August is the Month of Augustus


In the original ten-month Roman calendar, August was the sixth month of the year and called Sextilis. Originally, March, the month when military campaigns began, was the Roman calendar’s first month. In about 700 BC it became the eighth month of the year when King Numa Pumpilius added January and February to the Roman calendar.


Parenthetically, Numa is one of the most interesting characters written about by Plutarch in his famous lives of heroes, bedside reading for Napoleon while on military campaign and the favorite book of the founding fathers of the United States.


After Numa added January and February to the Roman calendar, he didn’t change the name of Sextilis; it retained its name as the sixth month even though it was now the eighth. Quoting Plutarch’s biography of Numa:

"He applied himself, also, to the adjustment of the calendar, not with exactness, and yet not altogether without careful observation. For during the reign of Romulus, they had been irrational and irregular in their fixing of the months, reckoning some at less than twenty days, some at thirty-five, and some at more; they had no idea of the inequality of the annual motions of the sun and moon, but held to this principle only, that the year should consist of three hundred and sixty days.

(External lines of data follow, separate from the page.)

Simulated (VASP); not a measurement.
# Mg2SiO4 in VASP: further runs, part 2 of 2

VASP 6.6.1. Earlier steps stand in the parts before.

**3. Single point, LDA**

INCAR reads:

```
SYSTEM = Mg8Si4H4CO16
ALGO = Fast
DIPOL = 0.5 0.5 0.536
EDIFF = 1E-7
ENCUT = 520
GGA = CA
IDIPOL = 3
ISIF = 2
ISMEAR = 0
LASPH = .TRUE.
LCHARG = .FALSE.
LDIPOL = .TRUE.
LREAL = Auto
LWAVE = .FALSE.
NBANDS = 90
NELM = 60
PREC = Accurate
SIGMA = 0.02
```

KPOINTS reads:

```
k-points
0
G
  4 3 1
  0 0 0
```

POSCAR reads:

"But Numa, estimating the extent of the inequality at eleven days, since the lunar year had three hundred and fifty-four days, but the solar year three hundred and sixty-five, doubled these eleven days, and every other year inserted after the month of February the intercalary month called Mercedinus by the Romans, which consisted of twenty-two days. This correction of the inequality which he made was destined to require other and greater corrections in the future."


Indeed, when Julius Caesar was in power in 46 BC and was campaigning to reform the calendar, he added two more days to the month, giving it its current length of 31 days.


In 8 BC, when Augustus was an old man of about 70 years of age, six years before his death, he renamed the month of Sextilis Mensis in his own honor. Sextilis Mensis was the month of his greatest triumphs, including the defeat of Cleopatra and Marc Antony in Egypt. August would also be the month of his death at the age of seventy-five.


Augustus was the only Roman Emperor who successfully renamed a month after himself during his lifetime. Other Roman emperors tried to do it, but failed. Their wishes were honored during their lifetime – largely out of fear, probably - but the months reverted to their traditional names after their deaths.


In about 15 BC, August was behind the colonization of a little backwater called Faventia, an Iberian settlement redrawn as a castrum, or military camp, in northeastern Hispania, whose full name was Colonia Faventia Julia Augusta Pia Barcino, today known as Barcelona.


Aug- is a PIE root and means “to increase”. It forms all or part of the following words: auction, augment, augur, august, author, auxiliary, inaugurate, auspicious. The Anglo-Saxon version of the same root is WAX, as opposed to WAIN. The root adds the sense of promising events, prosperity, plenty, and fullness. Not by coincidence, August is in agriculture the month of reaping the harvest. In Latin the adjective augustus means “venerable, majestic, noble”.


In England in the 11th century, after the invasion of the Normans, the Roman-derived August replaced the original name for the month on the Anglo-Saxon calendar: Weodmonað, or “weed month”.